6You will be blessed when you come in and blessed when you go out.
So as we done each week, I want you to say this with me so that I know we are in agreement . . . “The Generous Life is a Blessed Life. The Shared Life is a Blessed Life. The Sacrificed Life is a Blessed Life!”
So what is a sacrificed life and how does that lead to blessing?
You will remember last week I read to you Acts 2:38-47 and in that passage we get a glimpse of the Sacrificed life! 44 All the believers were together and had everything in common. 45 They sold property and possessions to give to anyone who had need.
This new church was simply acting out what Jesus had taught! Imagine that! That might be a lost concept. In an encounter with a rich young man, Jesus shows us the scope of sacrifice that is expected from those who want to live a blessed life. Jesus says to His disciples after talking to the young man who was unwilling to sacrifice . . .
Matthew 19:29 - “but anyone who sacrifices home, family, fields—whatever—because of me will get it all back a hundred times over, not to mention the considerable bonus of eternal life.”
It is as if sacrifice is a foregone conclusion. If Jesus felt the need to make this statement He must have come to the conclusion that our lives would be sacrificed lives.
Let me take you back to an account in the Old Testament that shows us an actual sacrifice, but also teaches us some things about living a sacrificed life.
And then this happened: Elijah the Tishbite, from among the settlers of Gilead, confronted Ahab: "As surely as GOD lives, the God of Israel before whom I stand in obedient service, the next years are going to see a total drought—not a drop of dew or rain unless I say otherwise."

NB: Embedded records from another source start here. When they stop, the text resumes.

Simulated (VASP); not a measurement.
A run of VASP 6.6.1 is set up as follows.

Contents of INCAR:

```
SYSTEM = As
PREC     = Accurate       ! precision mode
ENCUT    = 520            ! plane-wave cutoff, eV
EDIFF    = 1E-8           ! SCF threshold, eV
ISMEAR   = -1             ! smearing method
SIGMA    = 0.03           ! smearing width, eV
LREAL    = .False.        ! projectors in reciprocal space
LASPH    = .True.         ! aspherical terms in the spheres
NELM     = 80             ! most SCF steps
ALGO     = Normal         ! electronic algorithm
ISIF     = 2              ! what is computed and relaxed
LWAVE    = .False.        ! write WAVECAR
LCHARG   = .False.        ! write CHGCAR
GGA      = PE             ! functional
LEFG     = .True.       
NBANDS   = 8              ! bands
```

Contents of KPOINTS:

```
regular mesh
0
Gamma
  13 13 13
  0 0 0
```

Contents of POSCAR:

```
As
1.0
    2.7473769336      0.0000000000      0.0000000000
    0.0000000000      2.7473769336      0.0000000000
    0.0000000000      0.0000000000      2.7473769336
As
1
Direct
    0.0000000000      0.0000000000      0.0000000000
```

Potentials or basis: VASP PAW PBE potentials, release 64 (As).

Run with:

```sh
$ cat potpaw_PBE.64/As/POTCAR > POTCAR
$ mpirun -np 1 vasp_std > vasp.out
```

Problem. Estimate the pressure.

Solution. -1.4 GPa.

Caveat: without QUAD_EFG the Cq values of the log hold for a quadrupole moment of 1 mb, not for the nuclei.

I Kings 18:19-20, 25-39, 45-46
19 Here's what I want you to do: Assemble everyone in Israel at Mount Carmel. And make sure that the special pets of Jezebel, the four hundred and fifty prophets of the local gods, the Baals, and the four hundred prophets of the whore goddess Asherah, are there." 20 So Ahab summoned everyone in Israel, particularly the prophets, to Mount Carmel.
25 Elijah told the Baal prophets, "Choose your ox and prepare it. You go first, you're the majority. Then pray to your god, but don't light the fire." 26 So they took the ox he had given them, prepared it for the altar, then prayed to Baal. They prayed all morning long, "O Baal, answer us!" But nothing happened—not so much as a whisper of breeze. Desperate, they jumped and stomped on the altar they had made. 27-28 By noon, Elijah had started making fun of them, taunting, "Call a little louder—he is a god, after all. Maybe he's off meditating somewhere or other, or maybe he's gotten involved in a project, or maybe he's on vacation. You don't suppose he's overslept, do you, and needs to be waked up?" They prayed louder and louder, cutting themselves with swords and knives—a ritual common to them—until they were covered with blood. 29 This went on until well past noon. They used every religious trick and strategy they knew to make something happen on the altar, but nothing happened—not so much as a whisper, not a flicker of response. 30-35 Then Elijah told the people, "Enough of that—it's my turn. Gather around." And they gathered. He then put the altar back together for by now it was in ruins. Elijah took twelve stones, one for each of the tribes of Jacob. He built the stones into the altar in honor of God. Then Elijah dug a fairly wide trench around the altar. He laid firewood on the altar, cut up the ox, put it on the wood, and said, "Fill four buckets with water and drench both the ox and the firewood." Then he said, "Do it again," and they did it. Then he said, "Do it a third time," and they did it a third time. The altar was drenched and the trench was filled with water.